When they arrive at the Reward Challenge, Jeff tells them that they'll have a relay race of sorts. Out in a boat is rice, beans, and some guy from New Orleans with a funny accent. Also in the boat are some fish. One member of the team has to run out to the boat, which isn't out too far, probably waist deep for most, and grab each item individually. When they get back to their mat in the sand they'll toss the item to the next person, then to the next, to the next and finally to the anchor who has to put it into a box. When they move on to the fish the anchor has to chop the fish's head and tail off before putting it into the box. Whoever wins gets to keep all of what they've just put in the box, fish, rice and beans. The losing tribe will get to take home either a bag of rice or a bag of beans.
I'm sure this isn't the first time smelly things have been thrown at her face
The challenge starts and Casaya is off to a decent lead until Bobby drops a slippery fish. The person who throws it has to run, pick up the item and try tossing it back to the person who's dropped it. La Mina is able to catch up when Bruce has a hard time chopping the fish. Terry, as anchor, goes through the fish easily. There're eight fish all together. La Mina is up by two until Sally fraks it up. What they all should have done is layed down in the sand to get the slippery off, but they didn't do that and the fish keeps falling when she tries to catch it. Also, over at Casaya, Bobby's now anchor and makes up lots of time chopping the heads and tails off in one fell swoop. It gets down to the wire as Bobby and Terry are chopping their last fish. Bobby slams the head off and wins Casaya reward. Since La Mina lost again, someone has to go to Exile Island. Casaya selects Terry to go, since they've realized how important Terry is to La Mina. Terry's not too happy, since his main goal of finding the Immunity Idol has been reached.

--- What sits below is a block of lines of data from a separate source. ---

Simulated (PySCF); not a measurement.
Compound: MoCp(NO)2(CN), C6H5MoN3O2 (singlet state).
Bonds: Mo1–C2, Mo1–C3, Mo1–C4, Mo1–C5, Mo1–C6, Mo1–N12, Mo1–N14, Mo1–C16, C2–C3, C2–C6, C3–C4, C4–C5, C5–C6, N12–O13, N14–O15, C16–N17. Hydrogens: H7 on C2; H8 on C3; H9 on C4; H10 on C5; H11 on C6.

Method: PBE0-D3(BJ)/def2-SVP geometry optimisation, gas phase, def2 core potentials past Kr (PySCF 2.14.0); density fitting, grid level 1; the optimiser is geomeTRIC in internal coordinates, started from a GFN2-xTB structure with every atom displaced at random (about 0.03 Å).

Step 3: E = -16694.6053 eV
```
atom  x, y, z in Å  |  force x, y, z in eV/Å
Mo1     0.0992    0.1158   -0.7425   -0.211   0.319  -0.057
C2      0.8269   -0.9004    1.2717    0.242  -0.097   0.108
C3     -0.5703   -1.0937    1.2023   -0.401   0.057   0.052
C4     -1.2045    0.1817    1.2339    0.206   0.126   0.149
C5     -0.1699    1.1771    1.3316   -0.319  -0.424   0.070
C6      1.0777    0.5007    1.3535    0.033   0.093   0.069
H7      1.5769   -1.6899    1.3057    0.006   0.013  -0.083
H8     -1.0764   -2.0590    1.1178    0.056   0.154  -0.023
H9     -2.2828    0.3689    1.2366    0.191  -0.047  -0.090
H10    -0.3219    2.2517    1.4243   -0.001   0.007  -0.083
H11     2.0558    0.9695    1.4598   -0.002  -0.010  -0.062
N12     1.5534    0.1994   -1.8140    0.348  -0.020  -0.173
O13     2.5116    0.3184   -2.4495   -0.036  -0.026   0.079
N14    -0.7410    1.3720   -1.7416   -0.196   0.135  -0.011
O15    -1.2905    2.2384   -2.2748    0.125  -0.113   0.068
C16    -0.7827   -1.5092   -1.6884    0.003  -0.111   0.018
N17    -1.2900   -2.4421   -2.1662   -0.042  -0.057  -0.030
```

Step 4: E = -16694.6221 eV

Casaya's happy to return to camp with nearly 100 pounds of food. Unfortunately, they don't have refrigerators in the Panamanian jungle so how the hell are they going to eat it all? They were also given spices so my first thought is to salt it. Of course I have no idea how the hell you do that, but they didn't even think of that. The rains have set in so it's impossible for Casaya to get a fire going and cook their fish so they decide to have some sushi. Why does everybody look at Bruce? They chop it up and eat it. Cirie's never had sushi and hopes she doesn't wake up feeling sick the next morning.
Over at La Mina, they're happy to have their beans. They make a bit too many for the four remaining tribes mates and Austin goes back for seconds. Unfortunately, since their bodies have been deprived of food for so long the beans move quickly through them. Something I hope I never have to experience, diarrhea and vomiting in a jungle with no bathroom, toilet paper or soap. The agony continues through the night as both Nick and Austin take turns going to the jungle to take care of business.
I thought it was just women who met up in the bathroom
Casaya's having a better time. Because of the downpours everyone is under the shelter. Everyone except Bobby and Bruce who find shelter in the bathroom. Bobby's snagged the bottle of wine they won the day before and he and Bruce are helping themselves to it. Drunk, Bruce and Bobby make the promise that they'll never vote each other out. Bobby does tell us that as soon as they merge he's going to vote all those Casaya mofos out. Foreshadow #1. When the group wakes up the next morning they find both men in the bathroom, as Bruce stumbles out. When Bobby's confronted about taking the wine he admits he did it, and apologizes. Courtney gets on him still and he says that he doesn't care what she thinks. He calls her one of the most annoying people in the history of the world. Who do you think is the most annoying person in the world? Carrot Top? Terri Hatcher?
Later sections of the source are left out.